Little House In Ise

More About Testing at Honbu
November 28, 2008, 19:02
Filed under: Aikido, Japan | Tags: , , , , , , , , ,

If I train for 139 more days and complete an essay, I will be allowed to test in December of 2009. Different to some schools, the testing staff at Honbu do not flex or fudge numbers in order to test a student who they believe “ready”. They check that all minimums have been met and then schedule tests for everyone who meets the minimum requirements. Given the number of students who train here, the judges often don’t have a sense of the students’ ability before seeing their technique. As a result, they tend to be strict and it is common to see people fail for technical reasons.

The Aikikai Honbu requirements for 3rd dan are

“Minimum 2 years since 2nd dan, with 300 days of practice
Same as above plus Tachidori , Jodori and Taninzugake
Same as above (Topics will be assigned)”.

“Same as above”, means all previous test requirements and an essay. The additional requirements beyond 2nd dan are sword and staff disarming and multiple attackers (unspecified number).

Since I tend to be a bit on the wordy side, the essay requirement doesn’t bother me. The others will be challenging. You see, despite the world-class teaching staff and the resulting high quality students they attract, Honbu has neither sword nor staff training in their official curricula. Multiple attacker practice is also rare. So, what to do?

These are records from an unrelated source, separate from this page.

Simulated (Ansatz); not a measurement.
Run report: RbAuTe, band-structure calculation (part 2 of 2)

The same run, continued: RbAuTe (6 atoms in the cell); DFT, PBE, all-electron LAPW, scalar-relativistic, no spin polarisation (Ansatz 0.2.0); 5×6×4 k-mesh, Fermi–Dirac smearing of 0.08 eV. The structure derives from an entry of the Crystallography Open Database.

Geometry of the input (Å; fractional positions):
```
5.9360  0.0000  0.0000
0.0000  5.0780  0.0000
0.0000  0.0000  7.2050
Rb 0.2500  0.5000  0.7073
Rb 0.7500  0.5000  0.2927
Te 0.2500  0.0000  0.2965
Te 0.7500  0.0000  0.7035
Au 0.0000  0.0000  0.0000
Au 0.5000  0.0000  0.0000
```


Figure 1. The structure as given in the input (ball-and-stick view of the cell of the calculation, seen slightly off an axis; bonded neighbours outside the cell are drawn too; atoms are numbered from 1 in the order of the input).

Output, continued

Do it anyway! After class, before class, outside of class, these are the times and places to add the extra tools to the old Aikido bandoleer. After morning class, Mr. Kamitani has been grabbing me to practice sword disarming techniques. His 3rd dan test is in about 6 months and he is very worked up about swords. When Mr. Kamitani is absent or has found another victim (anyone who went to Iwama with the Russians seems to be fair game), I try to join Murai Senseu for jodori. If neither of them is available, Patrice still seems to enjoy very rough tanto tori practice.

For multiple attackers, I haven’t come up with a plan yet but I think getting a list of willing folks together shouldn’t be too hard. After that we just need to commandeer a corner of the mat and go for it. Only 139 training days till Christmas, Woohoo!


Teaching Your Habits
November 21, 2008, 18:28
Filed under: Aikido | Tags: , , , ,

For the last few days I have been training with people who have, in one way or another, indicated they wanted me to teach them. I mentioned that to a part-time Honbu student who I was chatting with after class and that reminded him of something his teacher has been emphasizing lately. His teacher has been saying that when teaching people above shodan (初段), you need to make certain that you are teaching basics rather than teaching your own habits.

Due to individual body differences, every Aikidoka will, to some extent, need to slightly adjust their technique to accommodate their own body but at that stage their goal should be to try to faithfully replicate their teachers’ art as closely as possible. The theory is that at shodan one’s focus should be on polishing the basics.

Thinking back over the last couple of days it was clear to me that, when asked, the areas I have emphasized were my own habits. Here are some of the things that came up.

Kotegaeshi: When coming out of the tenkan, I tend to throw an atemi at uke’s face. If they had any balance coming around, the punch takes that away (and leaves your hand in a good location to finish the throw). If they are already off balance, the strike makes them want to stay bent over backwards for a few moments longer than they might otherwise.

Shihonage: I like to keep uke’s arm very extended and round (levered upward by my own elbow and forearm) from initiation to the end when they are heading for the floor. When done this way, uke is less likely to either disengage or regain their balance as nage passes under their arm. The extension should be out not up otherwise taller uke can use their height advantage to escape. This is as I was taught but I have met a lot of people who seem to think it is a bit extreme.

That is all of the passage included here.